Toshiba: A tale of many scandals
The report, compiled by three lawyers, including the head of O’Melveny & Myers’ Tokyo office, concluded that the plot involved “acts suspected to be against laws” and represented an attempt to unfairly restrict the exercise of shareholder rights.
Central to the scandal was Kurumatani Nobuaki, then chief executive of Toshiba, who resigned in April amid fears that he might fail to win approval at the 2021 annual meeting later this month and following a botched $20bn buyout offer from private equity group CVC.
In revealing text messages, Kurumatani told one of his senior executives that Toshiba’s efforts to suppress moves by activist investors would not fall to its financial advisers – Goldman Sachs and Nomura – but would be mostly handled by the government. He is quoted as writing: “METI will play the main role this time.”
This latest scandal surrounding Toshiba is the culmination of five years of extraordinary turmoil at one of Japan’s most prominent companies. A series of incidents have included an accounting fraud, the collapse of the US nuclear unit, the sale of the prized chip business and a narrowly avoided delisting from the Tokyo Stock Exchange.
Investors have long suspected that Toshiba enjoyed unusually high levels of protection from the Japanese government and that shareholder interests were consistently suppressed.
Japan has had a long history of public/private entanglement, which lent the country its nickname Japan, Inc. The name gained notoriety in the 1980s when Western perception was that the alliance of Japan’s government bureaucrats and corporations established and implemented unfair trade policies.

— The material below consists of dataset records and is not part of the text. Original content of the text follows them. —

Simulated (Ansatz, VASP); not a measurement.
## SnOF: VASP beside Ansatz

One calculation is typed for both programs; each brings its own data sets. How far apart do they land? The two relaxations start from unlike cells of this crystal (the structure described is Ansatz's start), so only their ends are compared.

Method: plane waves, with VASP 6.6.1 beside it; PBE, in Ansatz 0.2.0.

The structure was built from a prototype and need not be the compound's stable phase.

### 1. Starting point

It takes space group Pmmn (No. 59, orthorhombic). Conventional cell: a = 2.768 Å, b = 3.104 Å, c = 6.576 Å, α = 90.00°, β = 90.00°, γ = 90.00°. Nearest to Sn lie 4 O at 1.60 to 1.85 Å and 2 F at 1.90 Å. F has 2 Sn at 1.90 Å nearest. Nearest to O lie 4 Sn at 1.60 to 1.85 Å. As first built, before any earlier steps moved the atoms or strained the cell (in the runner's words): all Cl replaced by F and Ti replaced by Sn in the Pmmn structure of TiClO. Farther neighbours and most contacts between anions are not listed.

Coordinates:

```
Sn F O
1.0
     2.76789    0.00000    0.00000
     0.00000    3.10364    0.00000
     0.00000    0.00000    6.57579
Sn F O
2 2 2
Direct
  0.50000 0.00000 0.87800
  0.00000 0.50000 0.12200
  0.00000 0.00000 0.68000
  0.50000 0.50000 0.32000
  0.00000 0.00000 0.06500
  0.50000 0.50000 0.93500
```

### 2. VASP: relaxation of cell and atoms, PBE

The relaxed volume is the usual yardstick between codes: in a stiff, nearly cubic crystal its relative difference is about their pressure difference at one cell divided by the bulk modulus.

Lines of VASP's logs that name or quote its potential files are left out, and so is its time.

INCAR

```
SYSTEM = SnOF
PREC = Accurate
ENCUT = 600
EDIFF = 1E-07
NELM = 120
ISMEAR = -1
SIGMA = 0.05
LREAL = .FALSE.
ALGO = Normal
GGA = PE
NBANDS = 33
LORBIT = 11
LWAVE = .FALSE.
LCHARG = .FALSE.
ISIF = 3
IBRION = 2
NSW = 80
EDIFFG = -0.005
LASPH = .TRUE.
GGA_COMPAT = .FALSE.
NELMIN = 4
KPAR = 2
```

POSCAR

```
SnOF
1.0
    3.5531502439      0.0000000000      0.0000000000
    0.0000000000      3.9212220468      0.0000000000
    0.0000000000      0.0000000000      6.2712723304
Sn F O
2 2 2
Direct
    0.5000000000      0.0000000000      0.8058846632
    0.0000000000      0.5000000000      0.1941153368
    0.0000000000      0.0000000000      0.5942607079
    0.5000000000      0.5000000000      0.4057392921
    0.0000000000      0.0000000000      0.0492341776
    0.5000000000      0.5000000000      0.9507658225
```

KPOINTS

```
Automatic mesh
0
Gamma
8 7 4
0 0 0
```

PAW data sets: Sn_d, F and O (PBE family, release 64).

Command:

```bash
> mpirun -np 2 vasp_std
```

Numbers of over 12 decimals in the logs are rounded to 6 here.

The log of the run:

Even today, Japan is known for having a protectionist approach when it comes to foreign control. Last year, the government identified 12 industries for which foreign investors purchasing a stake of 1% or more in one of its companies would be subject to pre-screening, Nikkei Asia reported.
Other Japanese multinationals have also struggled with collusion and corruption scandals. The former Nissan chief Carlos Ghosn famously fled Japan, where he was charged for financial misconduct, sparking an international incident.